The definition of a data breach seems to be reasonably straightforward and easy to understand — but that isn’t always the case. LinkedIn is back in the news thanks to a dataset containing profile information for 700 million records being traded among the darker actors on the internet. But LinkedIn is very clear about how they view this situation:
This was not a LinkedIn data breach and our investigation has determined that no private LinkedIn member data was exposed.
This statement is sufficiently unambiguous, but that fact remains that data about their members are being traded freely. So, is this a breach or not?
According to Wikipedia, it’s “the intentional or unintentional release of secure or private/confidential information to an untrusted environment.” Though this doesn’t answer the question as there’s the question of what’s secure or private/confidential information. ISO 27040 gives us the definition as “compromise of security that leads to the accidental or unlawful destruction, loss, alteration, unauthorized disclosure of, or access to protected data transmitted, stored or otherwise processed.” This doesn’t exactly answer the question either.

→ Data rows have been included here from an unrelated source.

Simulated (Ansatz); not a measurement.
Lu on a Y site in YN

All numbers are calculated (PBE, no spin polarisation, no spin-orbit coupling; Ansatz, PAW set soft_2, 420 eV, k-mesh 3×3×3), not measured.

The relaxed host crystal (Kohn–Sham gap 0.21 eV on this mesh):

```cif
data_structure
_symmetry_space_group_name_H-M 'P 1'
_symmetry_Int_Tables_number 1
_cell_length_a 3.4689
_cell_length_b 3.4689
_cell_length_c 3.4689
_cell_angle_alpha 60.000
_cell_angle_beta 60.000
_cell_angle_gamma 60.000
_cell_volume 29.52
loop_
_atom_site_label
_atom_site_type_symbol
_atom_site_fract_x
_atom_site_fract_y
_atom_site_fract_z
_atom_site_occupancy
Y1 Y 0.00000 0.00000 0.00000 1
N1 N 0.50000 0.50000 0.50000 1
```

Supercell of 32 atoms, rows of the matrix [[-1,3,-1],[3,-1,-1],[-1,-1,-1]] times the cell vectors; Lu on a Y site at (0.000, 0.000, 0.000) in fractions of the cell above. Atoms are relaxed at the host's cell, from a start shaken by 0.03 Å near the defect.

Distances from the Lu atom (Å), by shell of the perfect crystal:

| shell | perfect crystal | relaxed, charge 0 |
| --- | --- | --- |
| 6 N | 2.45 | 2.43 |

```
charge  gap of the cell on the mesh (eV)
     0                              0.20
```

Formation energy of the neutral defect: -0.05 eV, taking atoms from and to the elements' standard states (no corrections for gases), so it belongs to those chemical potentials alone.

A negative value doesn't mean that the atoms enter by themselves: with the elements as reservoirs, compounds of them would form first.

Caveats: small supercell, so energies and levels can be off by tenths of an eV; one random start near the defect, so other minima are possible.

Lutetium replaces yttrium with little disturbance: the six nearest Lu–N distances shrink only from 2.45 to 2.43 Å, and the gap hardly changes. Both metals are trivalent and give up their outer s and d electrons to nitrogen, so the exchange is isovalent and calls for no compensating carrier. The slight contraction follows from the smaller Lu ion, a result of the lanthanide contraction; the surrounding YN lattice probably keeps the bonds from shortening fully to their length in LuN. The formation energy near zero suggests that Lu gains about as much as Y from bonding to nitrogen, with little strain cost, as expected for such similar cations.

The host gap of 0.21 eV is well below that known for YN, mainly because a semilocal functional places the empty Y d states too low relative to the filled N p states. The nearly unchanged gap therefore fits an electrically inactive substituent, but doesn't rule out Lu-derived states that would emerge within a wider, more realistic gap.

Perhaps the right way to define a data breach is to craft a new definition that is a bit more clear: the release of information that is expected to remain private or otherwise restricted. I think most people would agree that this aligns with their mental model of a data breach.
It’s being reported that according to the attacker, the data was scraped using a LinkedIn API, leveraging that API to collect as much information as possible (though LinkedIn has stated that it’s a combination of their data and data from other sources). The data contains various information, such as email, name, phone number, geolocation data, Facebook profile, and more. All of this is data that users have provided to LinkedIn to build their profiles. In addition, LinkedIn provides this data to others, from third parties using their integration products to other users.
This raises the question, did users have a reasonable expectation that LinkedIn would protect this data? When data is provided to a social media company, most users aren’t aware of how it will be used or exposed. This can result in a situation where a user’s expectations don’t accurately align with what’s actually happening.
In this case, there is data that LinkedIn is knowingly making available, which has been collected and enhanced with data from other sources; this isn’t a breach in that the information is public, not protected, or otherwise private. So while users may see this as a breach, both of data and trust, it likely doesn’t meet the definition.
LinkedIn did clarify that this type of data scraping is a violation of their terms of service; relying on a legal document that almost no one reads to prevent their data from being used in illegal attacks doesn’t seem to be the most effective strategy. However, that’s the hill they’ve decided to make a stand on.
However, something that should be acknowledged is that it likely doesn’t matter if this is technically a breach or not; the impact to users is essentially the same. Data has been exposed that can be leveraged to simplify spearphishing, social engineering, and other attacks; it can also be further enriched in the future to enable new attacks.
So even though LinkedIn’s position that there wasn’t a breach is likely correct (from a technical point of view), it’s also wrong in that it’s a distinction without a difference. Making an argument from a technical perspective discounts the impact to users for the sake of protecting their brand does a disservice to the very users that have made them successful.